René Magritte, Empire of Light, 1954, sold for $121 million at Christie’s New York in November 2024. This painting came from the collection of designer and philanthropist Mica Ertegun. She bought it in 1968 after paying a price in the mid-five-figures to the Byron Gallery in New York.

Ask any serious collector why they buy art, and you’ll get a cocktail of reasons: beauty, curiosity, legacy, ambition, pleasure, status.

Ten years and a few auctions later, ask the same collector, and you’ll often hear: “It ended up being a smart investment.”

That’s the paradox of collecting: the best returns usually come to those who weren’t chasing them. But that doesn’t mean the financial side doesn’t matter. It does. It always has.

The question isn’t: “Is art a good investment?”

It’s: “What kind of investment is it, and who’s actually equipped to benefit from it?”

 

Art as Asset: Powerful, But Different

Art isn’t like stocks. There are no quarterly earnings, no cap rates, no public benchmarks.

What there is: scarcity, connoisseurship, cultural cachet, and increasingly more and more data.

But none of those guarantee liquidity. And none of them eliminate volatility.

Art is best understood as a store of value with identity benefits and an asymmetric upside. It’s emotional and strategic at once. That’s what makes it both compelling and complicated.

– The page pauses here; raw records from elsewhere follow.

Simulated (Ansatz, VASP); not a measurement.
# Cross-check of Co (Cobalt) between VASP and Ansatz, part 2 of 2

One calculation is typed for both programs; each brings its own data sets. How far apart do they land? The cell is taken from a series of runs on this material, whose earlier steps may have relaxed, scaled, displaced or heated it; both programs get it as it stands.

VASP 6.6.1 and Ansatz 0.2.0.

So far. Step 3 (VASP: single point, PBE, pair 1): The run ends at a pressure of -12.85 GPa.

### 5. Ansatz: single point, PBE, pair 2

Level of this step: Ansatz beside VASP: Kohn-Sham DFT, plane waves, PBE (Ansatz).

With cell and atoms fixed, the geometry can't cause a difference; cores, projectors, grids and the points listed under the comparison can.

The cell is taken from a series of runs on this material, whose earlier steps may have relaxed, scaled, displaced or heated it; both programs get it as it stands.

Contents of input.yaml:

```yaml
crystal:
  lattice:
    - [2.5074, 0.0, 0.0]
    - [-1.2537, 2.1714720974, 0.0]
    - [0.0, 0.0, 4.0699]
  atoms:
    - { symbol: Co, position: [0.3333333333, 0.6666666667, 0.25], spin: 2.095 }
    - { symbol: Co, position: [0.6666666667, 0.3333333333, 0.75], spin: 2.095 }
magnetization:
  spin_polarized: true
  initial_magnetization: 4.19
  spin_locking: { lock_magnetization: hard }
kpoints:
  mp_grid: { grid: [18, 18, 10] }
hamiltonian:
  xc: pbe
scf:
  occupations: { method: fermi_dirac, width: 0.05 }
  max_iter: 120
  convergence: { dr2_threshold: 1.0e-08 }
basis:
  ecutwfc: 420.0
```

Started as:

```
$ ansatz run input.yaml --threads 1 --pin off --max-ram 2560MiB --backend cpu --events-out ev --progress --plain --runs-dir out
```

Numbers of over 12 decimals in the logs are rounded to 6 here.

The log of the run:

As economist Clare McAndrew notes: art returns are increasingly framed around “self-focused motivations” of identity, pleasure and legacy, rather than cold ROI.

But that doesn’t mean collectors are naive. Many of them understand that collecting well is a long game, and that market cycles can’t always be timed. They hedge against illiquidity by building relevance, relationships, and reputation.

Collecting Is Psychological Before It’s Financial

James Delbourgo, in his forthcoming book A Noble Madness, traces the emotional roots of collecting, from Cicero’s critique of Verres’s lascivious object-amassing in ancient Rome, to Balzac’s fictional collector Cousin Pons, who hoards beauty because he can’t cope with real life.

Freud (who collected antiquities obsessively) famously said, “All giving is asking, and all asking is an asking for love.”

So yes, collecting is psychological. It’s intimate. And when driven by pure speculation, it almost always disappoints.

“I thought that artist was going to blow up” is one of the most expensive sentences in collecting. Without real conviction or understanding, most hyped buys quietly disappoint.

In contrast, the collectors who commit to a vision, who follow artists closely, who collect with curiosity and taste usually do just fine, even when the market dips.

 

The Real Risk Isn’t That Art Will Lose Value, It’s That You’ll Buy Poorly

Let’s be honest: not all art is investment-grade. In the past 15 years, the market has been flooded with speculation. Instagram darlings. Trophy flips. Every one of those bubbles left a trail of “collectors” who never understood what they were buying, or why.

But that’s not a failure of art. It’s a failure of discernment. True value in art is built on historical weight, cultural resonance, rarity, and support.

It’s also built on knowing when not to buy. On passing when the market is frothy. On knowing what it means when something is “museum quality” vs clever marketing.

As an advisor, I’ve always told clients: don’t just chase the price. Chase the narrative. Because the art that holds and grows over time isn’t always the flashiest.

It’s the work that means something to the world, not just the room it’s hanging in.

 

Art Is a Good Investment. But It’s a Better One When It’s Personal

Is art a good investment?

Yes, when it’s backed by knowledge, guided by long-term thinking, and grounded in real interest.

No, when it’s driven by FOMO, hype, or blind speculation.

Art isn’t a program trading algorithm. It’s a living and breathing ecosystem. It’s tied to culture, institutions, taste, politics, and time. It doesn’t always behave like other assets.

But for those who understand this and who buy smart, stay curious, and build relationships, art can be a deeply rewarding piece of both your portfolio and your identity.

Just don’t forget: returns come in many forms.

Some are financial. Others are felt in your gut, your soul, or the eyes of the next generation.

The smartest collectors I know don’t choose between those; they collect for both.